Over the past few months we’ve had a few new additions which we took from concept to creation. We began by designing and implementing a dynamic cross-breeding plant system, which yields various resources. These resources can then be used in other aspects of crafting to create some really unique and diverse items. We’ve also introduced player zones and customizable housing. This feature allows players to stake claim and create a unique plot of land, they consider home.
However with only a few months until the Alpha launch (Register Here), I’ve began shifting the development focus towards getting the game network ready. The game has been network aware for quite sometime but, there is a big difference between being aware and being ready. The progress in this area is going extremely well as most of the underlying fundamentals have been implemented. We are now going through and enhancing and implementing new features to make the online experience more enjoyable.
First let’s discuss player movement, latency and animation. When I began the average ping was right around 350-400 this was before implementing animation, yikes! This was to be expected as I knew that my initial packet push was overkill and had to be thinned out and optimized. So I ignored that aspect and continued by adding animation packets. Naturally the ping increased once again, this time it was sitting right around 2000-2500.
Alright, now it was time to optimize the packet delivery system. In a 3D environment a players position is recorded in what’s called a Vector3 and contains three floating point numbers which are extremely accurate up to several decimal places. So I began by rounding these numbers down for only the network transmission. Next I would evaluate these numbers and see if a significant movement or rotation had been detected and then forward that packet for delivery. This reduced the packet load dramatically as now only necessary packets were being sent, instead of sending redundant information.

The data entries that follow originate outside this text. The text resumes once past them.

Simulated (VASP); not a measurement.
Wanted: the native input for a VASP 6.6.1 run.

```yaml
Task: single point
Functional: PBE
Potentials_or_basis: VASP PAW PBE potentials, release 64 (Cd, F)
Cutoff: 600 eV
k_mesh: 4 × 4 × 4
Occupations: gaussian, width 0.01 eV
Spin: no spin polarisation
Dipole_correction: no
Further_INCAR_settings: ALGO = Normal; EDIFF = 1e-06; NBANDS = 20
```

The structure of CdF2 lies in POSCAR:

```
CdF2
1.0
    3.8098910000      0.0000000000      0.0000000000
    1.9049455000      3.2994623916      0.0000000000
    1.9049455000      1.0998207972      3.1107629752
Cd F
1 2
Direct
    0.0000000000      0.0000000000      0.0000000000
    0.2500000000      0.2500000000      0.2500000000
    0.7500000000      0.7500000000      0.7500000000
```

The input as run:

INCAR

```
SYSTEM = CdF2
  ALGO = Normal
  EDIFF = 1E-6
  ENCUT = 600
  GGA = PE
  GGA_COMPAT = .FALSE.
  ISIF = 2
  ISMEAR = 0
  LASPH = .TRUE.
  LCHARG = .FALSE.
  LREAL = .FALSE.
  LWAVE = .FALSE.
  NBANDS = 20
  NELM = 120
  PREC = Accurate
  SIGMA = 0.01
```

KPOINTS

Another bit of information that had to be removed and calculated after delivery was player direction and speed. When a player moves in any given direction their movement is a combination of forward, backward, left and right key combinations. Since a player may be moving in more than one direction at any given time, for example (forward & left): you have to calculate the blended direction and speed post process. I achieved this by retaining an instance of previous player position and calculating the DOT Product of the players movement. Using this technique I was able to obtain a direction indicator and also a speed modifier. Now I simply apply both of these variables to the players movement in-between draw cycles which results in very smooth and somewhat interpolated movement.
This entire process of packet optimization took a few days, but was well worth it! Remote players now experience very fluid movement, and rotation with no delays between packet to movement delivery. The best part is now the average ping from Florida->Texas->Florida sits stable at around 50-60, which is a HUGE performance increase! However, I’m not finished optimizing the packets yet! I’m still evaluating two different encryption/compression packages which should help reduce that number even further and assist in the prevention of packet sniffing.
We’re currently working on implementing a very unique and customizable player chat and communication system. Like most online games you have the standard chat box which displays public communications. We plan to extend this to offer private messaging, inbox notifications and local overhead chat communications. I understand that not everyone wants to see overhead chat communication, this is why we are implementing several options to customize the experience. You will have the option to change the onscreen duration, color and disable the feature all together.
On the back-end we’ve also added several improvements to protect players and allow game masters to quickly identify problems, such as: player abuse and hacking. Coming from a compliance and security software background, I understand the importance of not losing a single piece of information in day to day transactions and communication. This is why I’ve designed and implemented a 2-layer transactional log system. Using a non-blocking and low priority threaded logging system these transactions are sent to a MySQL server. In the event the MySQL server is unavailable or and error occurs during processing that data is then recorded into a local XML file. Upon the next server maintenance which is typically every hour and unnoticeable by the players, this local XML file is then merged into the MySQL database.
This system is being used to record communication, item creation, player trades, item destruction, etc. You can see from the illustration below how the system operates inside of the networking engine.
Over the next few months you will begin to see more and more networked components introduced. Some of these will include: equipment, inventory, resource node generation, gathering and much more! We’ve also allocated a solid month to improving the characters animation and combat system introduction. Since there are many underlying components that support the combat framework, we are saving that feature for last.